Tuesday, 27 November 2018 14:56 Written by Mónica Castillo


What happens when a daughter loses her mother? What actions and rituals will occupy an inquiry that the daughter knows in advance will receive no response?

When an artist loses her mother, she inherits a privileged legacy: the objects that accompanied her. Knowing that the relevance of this raw material is not its form, how it was made, or even its physical existence, the daughter becomes someone else when she returns to these objects with a creative agenda.

Then the artist establishes a contract. She reproduces favorite photos, selects fragments of them and reproduces them as ghostly images. Placed in the location where they lived on the shelves in the family room, the images appear even further away in time. More so than the photos themselves. She takes old plans of the family house and converts them into large inflatable objects. They are no longer the dream of a future space for all, but have been converted into split skins of objects that the daughter knows were precious to her mother. Like an archeologist in her childhood home, she rescues precise shadows, but not just any shadows, precisely those that were reflected in the blinds of her mother’s bedroom.

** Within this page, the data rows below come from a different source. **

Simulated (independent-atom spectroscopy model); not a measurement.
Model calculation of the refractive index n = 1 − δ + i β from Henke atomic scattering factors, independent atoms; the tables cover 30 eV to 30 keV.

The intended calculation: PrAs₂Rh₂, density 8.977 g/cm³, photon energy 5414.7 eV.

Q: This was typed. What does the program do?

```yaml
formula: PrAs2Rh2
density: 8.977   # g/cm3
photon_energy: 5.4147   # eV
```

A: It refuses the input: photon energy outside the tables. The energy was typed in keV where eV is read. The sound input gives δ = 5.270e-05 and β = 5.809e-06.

The central piece on display is the table where the family gathered. Over it, dangle images of the mother’s old cookbooks, of the dishes she prepared and the edible gifts she was lovingly offered at the end. The artist interposes metallic thread and beads among the images. She imagines herself treasuring these memories when she captures the reflected light, when she passes time with what are now objects, but once were a promise of life, of reciprocity. This cycle is affirmed by the oval shape of the table. With the help of these objects and actions, it is impossible not to return to the flow of giving that simultaneously nurtures, seals affections and creates daily memory. To furnish and inhabit the circle of gifts in order to keep it alive and not forget.

Finally, contradictorily, these gestures do not create meaning in themselves. It is impossible to separate them from the mother’s presence, because she was the first choreographer of what are now leftover scraps. It is the right and privilege of the daughter in mourning to decide what will last in memory, her memory. She can rescue, choose, pay attention, invest time in a legacy and thus re-acquaint herself with it. But it is the absence of the mother through “that tenuous fluid that must be protected forever,”* that not only initiates the creation, but makes it into an offering.